Top Chef Week 3: Hangin’ in the Chicago ‘hoods
So the Lincoln Park Zoo ate Valerie alive last week. Time to kick the carcass to the side and put the group on the chopping block again.
Quickfire Challenge: Classing up the taco
First off, if I was at an upscale restaurant, I sure as hell would pick a fillet over taco. No matter what.
So Rick Bayless from Frontera Grill and Topolobampo (?) is the guest judge and his face appears to be pulled tighter than a sheet which I notice while watching him look visibly nervous on camera and while Andrew looks like he’s having a seizure with the other contestants. Rick is sounding like he’s going through puberty as he talks about serving “tacos with a twist!” in his fine dining restaurants. I thought your voice was supposed to drop when you’re in your teens. Plus he handles his silverware like a girl, no offense.

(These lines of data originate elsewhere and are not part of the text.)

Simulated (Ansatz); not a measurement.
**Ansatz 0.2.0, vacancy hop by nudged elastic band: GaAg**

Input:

Manuel suddenly became very Latin with his inflection – but the cactus leaf was a great touch. Too bad Robert’s jicama shell (also genius) kicked his ass. Spike was keeping it “old school” with his food and K-Fed impression, rocking the fedora like a pimp while Mark is scratching his head like an ape thinking “what’s these crazy Americans up to now?” And yet again, Erik looks like he’s covered his food in poop (see week 1 and 2). If that plate came out to my table, I would send it back, even if it was free.
Elimination Challenge: Catering a block party (what neighborhood were they in?)
So it’s a pantry-raid this time, where two teams have to cater a block party with food only from the neighbors kitchens.
Blue team mutters like they’re challenged and Andrew is confused because he’s acting like Borat.
Erik’s corn dogs still have a poop-like presentation (on a stick!) but the smore bites on a stick and the kabobs looked really good. At the block party, Rick Bayless is back and he looks like he’s enjoying his opportunity to “slum” it outside of River North or the Gold Coast to mix with “real people” but with a very cosmopolitan shirt.
In the end, the blue team won, by a narrow margin and Andrew, who still appears to still be having a seizure, is sassy at Judges Table, along with Spike (K-Fed). But Erik went home because of his limp corn dogs and I have to agree that he should go because he works with corn dogs at his restaurant and he should have known better.
Next week, Ryan is still hot, Richard Roeper is on and Andrew thinks he’s Toulouse Lautrec this time.
No I don’t want to see the label:
So in this season the blatant branding is driving me insane. Maybe I’m more sensitive to it because I work in communications but if I have to see the GE Monogram logo ONE MORE TIME as they’re cooking or the Hill Valley Ranch dressing that “magically” is in the fridge and gets a flavor mention on camera or the Barilla pasta, Velveeta (which looked horribly unappetizing) and Kingsford charcoal – I might scream. Hey during Judges Panel the contestants were relaxing with Michelob, I hope they remembered to name-drop it or get a good shot of the label so Anheuser-Busch gets it’s full ad value.